LETI: LETI Researchers Know How to Improve Microwave Devices

A device based on a multilayer ferroelectric/silicon carbide structure can improve the efficiency of ultrahigh-frequency systems.

Radar and communication systems are based on ultrahigh-frequency (UHF) electronics technology. Now, microwave devices based on semiconductor and ferrite materials used in these systems have several drawbacks. Among these disadvantages are large microwave losses, low speed, and high power consumption. Therefore, researchers explore alternative materials with new properties and technologies to improve the operating parameters of microwave electronics.

One way to solve the existing problem of imperfect components for microwave devices is ferroelectric materials, which are superior in many electrophysical characteristics to both semiconductors and ferrites.

“There is a whole class of ferroelectric materials with high dielectric permittivity that are promising for microwave applications. Controllable microwave devices can be created based on ferroelectric materials: variable capacitors, phase shifters, delay lines, controllable filters.”

Andrey Tumarkin, Professor of the Department of Physical Electronics and Technology at LETI
The results of the LETI scientists’ research offer an alternative to semiconductor and ferrite materials for ultrahigh-frequency devices. The project implemented by the research team of the Department of Physical Electronics and Technology consisting of Associate Professors Andrey Altynnikov, Roman Platonov, and Assistant Professor Evgeny Sapego under the guidance of Professor Andrey Tumarkin won a grant of the LETI Youth Innovation Projects Contest.

The scientists developed a ferroelectric phase shifter, an ultrahigh-frequency component capable of controlling the phase of the microwave signal by changing the dielectric permittivity of the ferroelectric material under the influence of the electric field. The device is a multilayer structure consisting of ferroelectric and conducting layers on a silicon carbide substrate and is designed to operate at high microwave power.

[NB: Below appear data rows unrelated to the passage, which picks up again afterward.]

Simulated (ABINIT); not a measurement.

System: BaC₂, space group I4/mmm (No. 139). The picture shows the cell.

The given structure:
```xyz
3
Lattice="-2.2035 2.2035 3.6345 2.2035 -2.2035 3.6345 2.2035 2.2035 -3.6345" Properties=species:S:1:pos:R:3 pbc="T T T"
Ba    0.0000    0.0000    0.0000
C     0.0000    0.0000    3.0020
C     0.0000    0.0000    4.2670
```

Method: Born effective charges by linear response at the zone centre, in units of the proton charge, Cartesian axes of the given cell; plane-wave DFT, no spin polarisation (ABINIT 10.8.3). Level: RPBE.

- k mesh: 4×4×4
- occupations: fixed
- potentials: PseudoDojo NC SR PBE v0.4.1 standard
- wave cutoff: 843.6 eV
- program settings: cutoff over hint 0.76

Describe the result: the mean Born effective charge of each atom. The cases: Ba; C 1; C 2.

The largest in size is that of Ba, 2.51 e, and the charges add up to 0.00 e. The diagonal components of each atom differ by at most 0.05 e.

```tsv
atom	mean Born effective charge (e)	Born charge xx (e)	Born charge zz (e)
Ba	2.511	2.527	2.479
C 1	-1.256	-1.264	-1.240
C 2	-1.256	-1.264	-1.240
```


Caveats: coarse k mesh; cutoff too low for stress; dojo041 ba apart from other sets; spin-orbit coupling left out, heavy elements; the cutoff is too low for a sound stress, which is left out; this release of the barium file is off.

“The advantage of our developed phase shifter is the use of a silicon carbide substrate, a material with high thermal conductivity, which makes it possible to increase the operating power of the device and avoid overheating it.”

Evgeny Sapego, Assistant Professor of the Department of Physical Electronics and Technology at LETI
At the moment, the researchers test electrophysical and power characteristics of the experimental prototype of the phase shifter together with colleagues from Rohde & Schwarz.